Generate & Tag Topics with Hyperbolic Geometries

Hyperbolic Spaces

In figure (a) we see a concept tree in Euclidean spaces. Words such as space shuttle and satellite, which belong to moderately different super-concepts such as vehicles and space, respectively, are brought closer together due to their semantic similarity. This leads to a convergence of their surrounding words, such as helicopter and solar system, creating a false distance relationship and a crowding effect in Euclidean spaces

In figure (b), we see a concept tree in Hyperbolic spaces (Poincaré ball), which inherently has more space (represented by grey circles) than Euclidean spaces. The distances here grow exponentially towards the edge of the ball, and the concepts at deeper levels such as helicopter and solar systems move apart in these growing spaces and are far from each other. 

The dashed blue line shows how the distances in both spaces are calculated.

HyHTM: Hyperbolic Geometry based Hyperbolic Topic Model  

Published at Findings of ACL, 2023 [Code] [Paper], presented at Findings Spotlight

Also presented at NeurIPS WiML Workshop, 2021 [Paper] [Oral Presentation

Hierarchical Topic Models (HTMs) are useful for discovering topic hierarchies in a collection of documents. 

Problem 1: Traditional HTMs often produce hierarchies where lower-level topics are unrelated and not specific enough to their higher-level topics. 

Solution: We use hyperbolic geometry to create topic hierarchies that better capture hierarchical relationships in real-world concepts. To achieve this, we propose a novel method of incorporating semantic hierarchy among words from hyperbolic spaces and encoding it explicitly into topic models. This encourages the topic model to attend to parent-child relationships between topics.


Problem 2: Existing methods can be computationally expensive (taking ~32 hrs for even 18k documents)

Solution: Pre-computation of word-hierarchies can save up a lot of time!


Figure on the right shows hierarchies by HyHTM (Ours) Vs CluHTM which uses euclidean embeddings. 
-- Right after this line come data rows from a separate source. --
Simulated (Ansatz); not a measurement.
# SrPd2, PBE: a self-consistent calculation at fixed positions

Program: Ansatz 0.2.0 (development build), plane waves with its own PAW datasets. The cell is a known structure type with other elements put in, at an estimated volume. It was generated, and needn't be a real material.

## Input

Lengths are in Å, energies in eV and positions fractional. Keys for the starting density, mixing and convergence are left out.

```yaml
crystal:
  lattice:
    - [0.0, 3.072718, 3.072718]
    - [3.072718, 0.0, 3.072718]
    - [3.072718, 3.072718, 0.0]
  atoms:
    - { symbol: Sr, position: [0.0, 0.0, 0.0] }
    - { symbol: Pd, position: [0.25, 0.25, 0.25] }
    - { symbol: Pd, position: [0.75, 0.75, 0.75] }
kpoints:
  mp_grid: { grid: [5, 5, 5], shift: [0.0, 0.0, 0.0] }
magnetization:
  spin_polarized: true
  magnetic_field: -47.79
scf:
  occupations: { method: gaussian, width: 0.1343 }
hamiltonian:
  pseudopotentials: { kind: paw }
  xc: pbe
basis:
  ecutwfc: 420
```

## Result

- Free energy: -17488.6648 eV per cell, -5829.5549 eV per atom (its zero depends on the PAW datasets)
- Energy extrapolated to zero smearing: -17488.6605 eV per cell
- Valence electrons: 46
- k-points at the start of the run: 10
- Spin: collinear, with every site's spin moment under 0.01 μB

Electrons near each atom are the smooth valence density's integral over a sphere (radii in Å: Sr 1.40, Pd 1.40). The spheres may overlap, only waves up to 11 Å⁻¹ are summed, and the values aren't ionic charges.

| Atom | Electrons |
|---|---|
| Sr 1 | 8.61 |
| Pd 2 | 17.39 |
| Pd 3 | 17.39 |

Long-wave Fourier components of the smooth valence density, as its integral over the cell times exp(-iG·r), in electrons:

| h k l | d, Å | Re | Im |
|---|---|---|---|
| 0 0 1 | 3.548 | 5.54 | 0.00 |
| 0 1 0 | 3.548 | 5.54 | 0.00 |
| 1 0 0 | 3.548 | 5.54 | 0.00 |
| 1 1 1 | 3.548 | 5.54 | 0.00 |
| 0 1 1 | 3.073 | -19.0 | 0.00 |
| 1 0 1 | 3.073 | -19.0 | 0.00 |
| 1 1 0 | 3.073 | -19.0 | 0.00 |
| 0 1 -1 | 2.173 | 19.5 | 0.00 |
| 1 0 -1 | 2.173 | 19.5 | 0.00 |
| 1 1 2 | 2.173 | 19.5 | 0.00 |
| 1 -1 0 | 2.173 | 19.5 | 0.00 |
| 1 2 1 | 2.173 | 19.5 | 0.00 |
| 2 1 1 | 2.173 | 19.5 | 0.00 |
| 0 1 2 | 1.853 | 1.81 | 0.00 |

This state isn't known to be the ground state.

Topic Label with Hierarchical Relationships


Topic Models are statistical tools to learn, extract, recognize latent topics present in a collection of documents. A topic is usually represented by a list of terms ranked by their probability but these can be difficult to interpret.

We propose an unsupervised topic labeler which employs the parent-child hierarchical relations present in the hyperbolic geometry to assign labels to topics.